The Wikiart dataset

(David Pfahler) #1

I want to go for a rather challenging dataset and have stumbled upon the wikiart.org dataset. It is the biggest dataset of paintings and has been in use in some papers. However, I cannot for the life of me find a way to download it fast.

What I have tried:

  • Download a version of the Wikiart Dataset used by Chan et al in their ArtGAN paper presented at ICIP2016 presented on their GitHub repository; Problem: extremely slow download speeds (300KB/s)
  • Use the Wikiart Retriever by Lucas David. Also seems to take forever (ran for several hours) and I am not sure it had downloaded any images by that point.

I cannot find a way to download the dataset from wikiart.org directly. Any help would be much appreciated.

2 Likes

(Benoit) #2

For me, right now, the download speed of http://www.cs-chan.com/source/ICIP2017/wikiart.zip is around 900 kB/s and will took 7h.
It may depend on the time of the day and the load of the server.

0 Likes

(David Pfahler) #3

So that is the best / only way to download the dataset, then?

0 Likes

(Michal Wawrzyniuk) #4

Try

wget -c <your download url>

It will always start download from last point

M

1 Like

(Cedric Chee) #5

I don’t know the best way. For me, I usually start with cURL. If the download is slow (~KiB/s), I switch to aria2. aria2 is an ultra fast download manager. I download the file directly to my AWS VM. So, this is using AWS fast down/uplink network and the download speed is ~20MiB/s. The ETA of the file is 19 minutes.

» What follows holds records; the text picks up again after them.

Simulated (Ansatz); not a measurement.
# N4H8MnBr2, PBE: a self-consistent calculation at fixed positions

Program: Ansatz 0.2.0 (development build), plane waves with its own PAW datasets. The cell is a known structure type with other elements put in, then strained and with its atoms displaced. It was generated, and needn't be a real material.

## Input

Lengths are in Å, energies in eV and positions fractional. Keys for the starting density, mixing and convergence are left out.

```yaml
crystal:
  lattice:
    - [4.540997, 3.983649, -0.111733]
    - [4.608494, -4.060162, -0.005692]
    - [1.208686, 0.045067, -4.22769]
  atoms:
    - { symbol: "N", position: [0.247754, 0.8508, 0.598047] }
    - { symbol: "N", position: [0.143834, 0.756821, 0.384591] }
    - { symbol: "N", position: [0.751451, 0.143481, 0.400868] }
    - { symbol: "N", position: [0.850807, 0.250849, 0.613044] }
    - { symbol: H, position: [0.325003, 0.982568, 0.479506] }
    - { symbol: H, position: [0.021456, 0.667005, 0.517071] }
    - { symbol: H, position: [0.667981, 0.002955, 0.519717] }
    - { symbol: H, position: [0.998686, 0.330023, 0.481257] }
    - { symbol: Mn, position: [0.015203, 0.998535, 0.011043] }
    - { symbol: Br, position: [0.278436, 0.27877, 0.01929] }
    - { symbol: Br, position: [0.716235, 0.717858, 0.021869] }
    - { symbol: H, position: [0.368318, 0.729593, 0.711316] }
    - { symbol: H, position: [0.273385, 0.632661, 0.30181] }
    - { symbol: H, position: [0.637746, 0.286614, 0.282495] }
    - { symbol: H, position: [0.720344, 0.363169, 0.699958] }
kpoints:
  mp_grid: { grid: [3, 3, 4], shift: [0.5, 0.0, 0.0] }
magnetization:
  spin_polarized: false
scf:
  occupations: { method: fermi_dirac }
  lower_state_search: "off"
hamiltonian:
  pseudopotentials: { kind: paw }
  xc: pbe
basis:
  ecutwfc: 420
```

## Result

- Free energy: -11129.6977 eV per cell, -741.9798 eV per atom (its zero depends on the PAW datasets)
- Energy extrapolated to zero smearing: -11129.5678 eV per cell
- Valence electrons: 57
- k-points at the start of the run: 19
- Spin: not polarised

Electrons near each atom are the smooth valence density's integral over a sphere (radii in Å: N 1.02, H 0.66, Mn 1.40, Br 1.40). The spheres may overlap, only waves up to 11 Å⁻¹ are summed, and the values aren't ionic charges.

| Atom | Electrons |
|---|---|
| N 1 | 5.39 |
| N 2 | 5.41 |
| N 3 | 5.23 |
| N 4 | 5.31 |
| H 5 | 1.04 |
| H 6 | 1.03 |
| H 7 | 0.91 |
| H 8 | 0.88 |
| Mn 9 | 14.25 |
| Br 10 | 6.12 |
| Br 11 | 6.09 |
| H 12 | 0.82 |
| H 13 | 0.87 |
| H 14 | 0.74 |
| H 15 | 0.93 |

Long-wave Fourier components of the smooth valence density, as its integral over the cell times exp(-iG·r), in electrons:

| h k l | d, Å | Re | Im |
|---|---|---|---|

aria2c --file-allocation=none -c -x 5 -s 5 http://www.cs-chan.com/source/ICIP2017/wikiart.zip

  • Multi-connection download
  • Multi-threaded
  • Lightweight

I am not affiliated with aria2. Try it out and good luck!

6 Likes

(David Pfahler) #6

Thanks! I will give it a try. But I think the hosting server just doesn’t go faster.

0 Likes

(David Pfahler) #7

Following up on the Wikiart dataset, I finally downloaded it and ran the standard fastai lesson 1 process on it. And guess what, I got 60% accuracy predicting the exact right style. I find that very impressive. My attention was drawn to this dataset after reading the paper The Shape of Art History in the Eyes of the Machine and as far as I can see, their best accuracy was 60% as well. (Of course the paper goes much further than just doing classification, but I still find this very impressive).

One lesson I took away: Sometimes you might need to filter out corrupt images, as my learner seemed to crash on .fit_one_cycle when it encountered strange, truncated images.

1 Like

(Orfeas Menis) #8

Hello, may I ask from where did you finally download the Dataset? Because I have been searching for a link or anything at wikiart.org, but I didn’t find anything. I was thinking about downloading the Chan et al version of the dataset. Thanks!

0 Likes

(Jacopo Attolini) #9

Hello, can I ask what techniques do you use to train your model with such large datasets? I want to use this dataset but I am really struggling to upload it on Colab

0 Likes

(David Pfahler) #10

Update: After me contacting Professor Chan, he was kind enough to update the links here https://github.com/cs-chan/ArtGAN/tree/master/WikiArt%20Dataset

1 Like

#11

After I download the dataset from this url, it always meet error when I unzip the zip file.I’m a little confused on how to solve this problem now.

0 Likes

(David Pfahler) #12

I remember having the same problem, but then it somehow went away. I know that isn’t very helpful, but I can share the code I found in my notebook I was working in at the time:

base_dir = '.'
zipfile = base_dir + "/wikiart.zip"
#!wget http://web.fsktm.um.edu.my/~cschan/source/ICIP2017/wikiart.zip -O "{zipfile}" -c

#!unzip -n "{zipfile}" -d "{base_dir}"

csvzipfile = base_dir + "/wikiart_csv.zip"
#!wget http://web.fsktm.um.edu.my/~cschan/source/ICIP2017/wikiart_csv.zip -O "{csvzipfile}" -c
#!unzip "{csvzipfile}" -d "{base_dir}"

The commented parts are the lines I only run once, so you need to uncomment them. You might also need to update the URLs (I’m not sure if they are correct).

0 Likes

(Minh) #13

Interesting dataset @davidpfahler. Thanks for sharing. I just wonder since the dataset is big (25.4 GB), it does not fit into memory. So did you run it using lesson 1 process in a machine that has > 32GB of ram?

0 Likes

(David Pfahler) #14

I ran this on an AWS p2.xlarge machine, but I don’t remember how I handled the data loading process.

1 Like